I would never order steak when I went out. I used to think, “Why order steak in a restaurant when it’s so easy to make one at home?” I guess I imagined all steaks coming from the BPM and tasting, well, just okay. At some point that changed. I’m guessing my love affair with steak began after eating at a Peter Luger’s for the first time, but I can’t be sure.
I meet Gail around 7, for dinner at Del Frisco’s, one of New York’s premier steakhouses. She looks radiant. She arrives at the restaurant a few minutes before I do and already she is best friends with the maître d. You can’t help but be attracted to Gail’s very large and welcoming personality.
Gail notices and comments on the plain white top I’m wearing. “Is that Wolford?” she asks. Coincidentally, both of us are dressed almost all in Wolford...me in a white long sleeve top and a black wool skirt, she in a black long sleeved bodysuit and black pants. I like getting dressed up, as I do it so rarely.

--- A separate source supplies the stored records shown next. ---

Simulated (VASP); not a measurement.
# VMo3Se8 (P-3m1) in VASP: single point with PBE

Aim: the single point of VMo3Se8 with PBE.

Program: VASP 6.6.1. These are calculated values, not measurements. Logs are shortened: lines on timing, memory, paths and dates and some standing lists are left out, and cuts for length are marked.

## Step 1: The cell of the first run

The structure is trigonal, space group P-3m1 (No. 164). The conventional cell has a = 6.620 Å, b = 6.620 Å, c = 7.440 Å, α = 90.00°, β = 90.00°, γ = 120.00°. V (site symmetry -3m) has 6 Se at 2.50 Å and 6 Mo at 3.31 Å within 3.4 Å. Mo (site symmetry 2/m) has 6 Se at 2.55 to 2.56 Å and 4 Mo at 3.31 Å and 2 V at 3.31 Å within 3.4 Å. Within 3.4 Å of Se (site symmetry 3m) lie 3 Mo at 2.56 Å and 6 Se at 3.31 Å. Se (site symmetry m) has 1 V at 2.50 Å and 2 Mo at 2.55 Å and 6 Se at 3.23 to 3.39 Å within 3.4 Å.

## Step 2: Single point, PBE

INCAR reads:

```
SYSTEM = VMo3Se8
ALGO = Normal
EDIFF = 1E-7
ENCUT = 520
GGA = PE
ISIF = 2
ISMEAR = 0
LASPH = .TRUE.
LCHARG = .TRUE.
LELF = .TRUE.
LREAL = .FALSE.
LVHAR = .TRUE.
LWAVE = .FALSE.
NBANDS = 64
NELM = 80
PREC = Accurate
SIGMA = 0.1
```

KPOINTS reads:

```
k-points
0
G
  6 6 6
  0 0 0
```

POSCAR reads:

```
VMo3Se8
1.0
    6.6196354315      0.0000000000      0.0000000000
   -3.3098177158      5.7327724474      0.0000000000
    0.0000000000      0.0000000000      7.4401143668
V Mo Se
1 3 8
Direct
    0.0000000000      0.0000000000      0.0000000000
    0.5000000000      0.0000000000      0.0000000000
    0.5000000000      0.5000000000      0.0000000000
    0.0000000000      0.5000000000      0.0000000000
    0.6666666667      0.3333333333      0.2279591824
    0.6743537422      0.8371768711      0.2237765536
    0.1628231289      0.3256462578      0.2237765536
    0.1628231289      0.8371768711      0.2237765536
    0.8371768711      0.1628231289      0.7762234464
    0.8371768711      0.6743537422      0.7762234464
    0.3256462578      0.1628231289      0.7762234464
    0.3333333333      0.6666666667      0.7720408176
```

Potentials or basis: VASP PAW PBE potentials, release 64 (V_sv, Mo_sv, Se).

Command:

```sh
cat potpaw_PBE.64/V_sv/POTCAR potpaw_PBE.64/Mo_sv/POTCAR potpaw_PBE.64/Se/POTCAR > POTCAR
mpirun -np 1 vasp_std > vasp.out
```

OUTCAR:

We both order one glass of red wine (enough that we feel it by the end of the meal) and split an excellent tuna tartare appetizer. But the real standout is the steak we each get, with a side of some of the best creamed spinach I’ve ever eaten. I want to savor every bite of my perfectly cooked medium rare 16-ounce prime strip steak (I take home only a third, if that). The difference between a very good steak (like the kind I can make at home) and a great one is so vast, it barely tastes like eating from the same food group. We end up sharing a 7-layer lemon cake, which Gail hardly eats and I almost totally consume.
It’s a warm spring-like night. After dinner, we walk over to Rockefeller Center and watch the ice-skaters. Between the food and the company, if Gail were a guy, I might just have fallen in love tonight.